Something died inside my wall

Fall is usually such a wonderful time of year. The humidity thins out and you can breathe. Snow geese decide that the best migration ends all over the local golf course. Pee Wee Football starts and parents dress their itty bitty toddlers in full pads and huge helmets and expect the kids to run in a straight line. Good times.

But not this year. Two days ago, I noticed a faint smell. So I asked DeHusband to wash out the garbage can. But the smell got worse. So I started cleaning, thinking one of the cats barfed and I just couldn’t find it. My bathroom has never been so clean. I *even * vacuumed under the bed. Nope. Something, probably a squirrel, has crawled into the outer wall, right at our bedroom, and died.

The smell is horrible and there is no way to get to it. Short of pulling down a brick wall, which we can’t afford. It’s also in an area that you can’t get to from the attic. Stupid dead critter. Why couldn’t you have just near the little hole? Why’d you have to crawl way on up in there and start decomposing.

I hate Fall.

Wouldn’t there be some kind of company that would have telescoping, bendy tools that could reach the thing and dispose of it? (Going by the idea that they can send new wiring all over in a house.) I don’t know how much it would cost, or if you could afford it. If it’s bothering you that much, you might look into it though. Good luck.

It seems such companies are all over. Here, here, and here. I searched " Dead animal in your wall? We can get rid of it." and “Removal of Dead Animal in Wall”. Maybe there is such a company in your area too, especially since such a thing isn’t uncommon?

Oh, man, do I know what you’re talking about! We were having a BAD rodent problem last spring, and instead of letting me call the exterminators (who have a stink-free way to de-mouse the house), my husband insisted on putting out poison himself. So from late spring to mid summer, I’d come home to find the most ghastly smell permeating the entire house. Eeeuuuuu!

My husband waited until I moved out (temporary–I hope–separation) to get the branches cut down and plug up all the mouse/squirrel entrances to the house that he could fine. Oh, well, if I end up going back home, I hope that next summer will be more pleasant for my olfactory senses.

Cinderblock house + rats + poison +/or broken neck=The nastiest stench ever.

Growing up we had at least 3 “dead rats or something” decompose within the wall between the laundry room and kitchen at different times.

It takes about 3-5 months for the Eau de rat to resolve itself.

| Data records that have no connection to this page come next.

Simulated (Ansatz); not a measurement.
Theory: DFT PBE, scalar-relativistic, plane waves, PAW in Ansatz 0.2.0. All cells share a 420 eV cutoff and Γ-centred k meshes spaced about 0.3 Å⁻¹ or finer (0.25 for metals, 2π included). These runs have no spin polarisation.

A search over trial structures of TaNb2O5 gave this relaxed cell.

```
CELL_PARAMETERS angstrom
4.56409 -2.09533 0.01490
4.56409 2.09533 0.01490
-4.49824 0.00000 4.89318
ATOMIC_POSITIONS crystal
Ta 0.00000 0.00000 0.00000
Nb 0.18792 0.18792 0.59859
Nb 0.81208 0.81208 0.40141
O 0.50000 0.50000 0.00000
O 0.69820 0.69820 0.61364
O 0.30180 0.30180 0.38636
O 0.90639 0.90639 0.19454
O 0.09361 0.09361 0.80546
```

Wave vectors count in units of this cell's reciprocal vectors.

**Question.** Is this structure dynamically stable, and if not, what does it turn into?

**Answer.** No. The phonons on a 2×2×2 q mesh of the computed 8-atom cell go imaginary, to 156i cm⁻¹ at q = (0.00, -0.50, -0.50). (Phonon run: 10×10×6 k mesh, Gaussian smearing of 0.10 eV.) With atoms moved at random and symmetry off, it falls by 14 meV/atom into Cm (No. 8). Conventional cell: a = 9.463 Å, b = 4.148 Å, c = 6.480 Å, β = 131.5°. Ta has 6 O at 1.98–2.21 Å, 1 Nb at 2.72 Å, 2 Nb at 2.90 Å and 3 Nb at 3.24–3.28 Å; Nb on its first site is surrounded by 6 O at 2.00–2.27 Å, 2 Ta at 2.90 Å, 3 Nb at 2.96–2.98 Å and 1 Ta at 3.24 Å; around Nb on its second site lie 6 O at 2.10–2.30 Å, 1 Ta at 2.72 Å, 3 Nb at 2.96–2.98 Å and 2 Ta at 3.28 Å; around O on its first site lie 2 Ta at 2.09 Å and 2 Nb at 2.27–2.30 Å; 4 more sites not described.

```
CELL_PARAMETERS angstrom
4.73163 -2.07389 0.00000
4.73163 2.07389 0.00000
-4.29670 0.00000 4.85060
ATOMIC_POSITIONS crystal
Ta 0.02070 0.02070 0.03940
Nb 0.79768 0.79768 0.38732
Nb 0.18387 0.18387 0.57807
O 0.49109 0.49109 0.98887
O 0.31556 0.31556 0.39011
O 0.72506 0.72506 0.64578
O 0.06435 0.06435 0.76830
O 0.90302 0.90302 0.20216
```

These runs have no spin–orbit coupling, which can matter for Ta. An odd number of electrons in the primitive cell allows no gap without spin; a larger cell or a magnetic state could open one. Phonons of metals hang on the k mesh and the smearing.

I thought that I was just losing my mind until I described the funk well enough for Mom to explain that it matched the description she had read of the smell of a decomposing rat. The two of them explained to me that they could not smell the stench after 2 days. I am “blessed” with an estrogen enhanced bionic sniffer and I was in torment during those years that the events occured. I never stopped smelling it until it was “all gone”/dried out.

I guess the odor is greater the larger the critter. There was an eletricuted cat behind the office one summer. I could not figure out what the odor was and it about knock me down after 5 days. Finally I found a pitiful carcass behind the garage and had someone remove it.